Wednesday, January 14, 2015

January 17





We keep a birdfeeder just outside the sliding door of the sunroom, set on the end of a shepherd’s pole that is driven into the grass. Each morning my wife Sarah fills the tube full of black sunflower oil seeds and puts any excess in a little pile on the edge of the porch.

After weeks of this daily practice, the area around the feeder is littered with the cast offs that birds pull out of the feeder and drop on the ground below. It gives the snow a deeply peppered look.

I am watching around the feeder today, only because we have this jittery red squirrel whose antics around the porch are irresistibly comical. The red squirrel is one of among several resident squirrels that consist of roughly five ground and our singular red. We also have flying squirrels that live among the trees, but as they are largely nocturnal, we rarely see them and only occasionally hear their calls.

Our red typifies the petulant manner that Beatrix Potter so aptly describes in several of her children’s stories. He darts about defiantly often stopping to posture with two legs pushed forward and head held upright, chittering his warning call and briskly flicking about his tail.

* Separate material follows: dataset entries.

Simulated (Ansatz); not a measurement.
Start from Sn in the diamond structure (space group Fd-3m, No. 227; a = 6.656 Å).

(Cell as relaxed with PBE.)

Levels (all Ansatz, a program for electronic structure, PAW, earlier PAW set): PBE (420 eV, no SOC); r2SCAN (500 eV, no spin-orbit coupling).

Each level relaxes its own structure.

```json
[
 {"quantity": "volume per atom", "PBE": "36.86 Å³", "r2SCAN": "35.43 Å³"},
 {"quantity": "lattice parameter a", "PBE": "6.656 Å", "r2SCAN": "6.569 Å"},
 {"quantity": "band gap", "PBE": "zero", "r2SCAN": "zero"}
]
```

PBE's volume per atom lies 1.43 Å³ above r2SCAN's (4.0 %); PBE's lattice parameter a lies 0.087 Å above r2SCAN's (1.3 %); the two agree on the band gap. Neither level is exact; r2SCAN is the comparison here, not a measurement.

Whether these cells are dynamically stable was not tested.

Defiance will just as quickly give way to retreat when a passing shadow or sudden noise startles this mercurial little thing.

He is a hoarder that one, like all such rodents, and I suspect that the easy pickings of the sunflower cast-offs provide a ready supply of energy. This is particularly true as I believe the red may have forgotten more buried caches than he can remember, and what’s to worry when food is provided?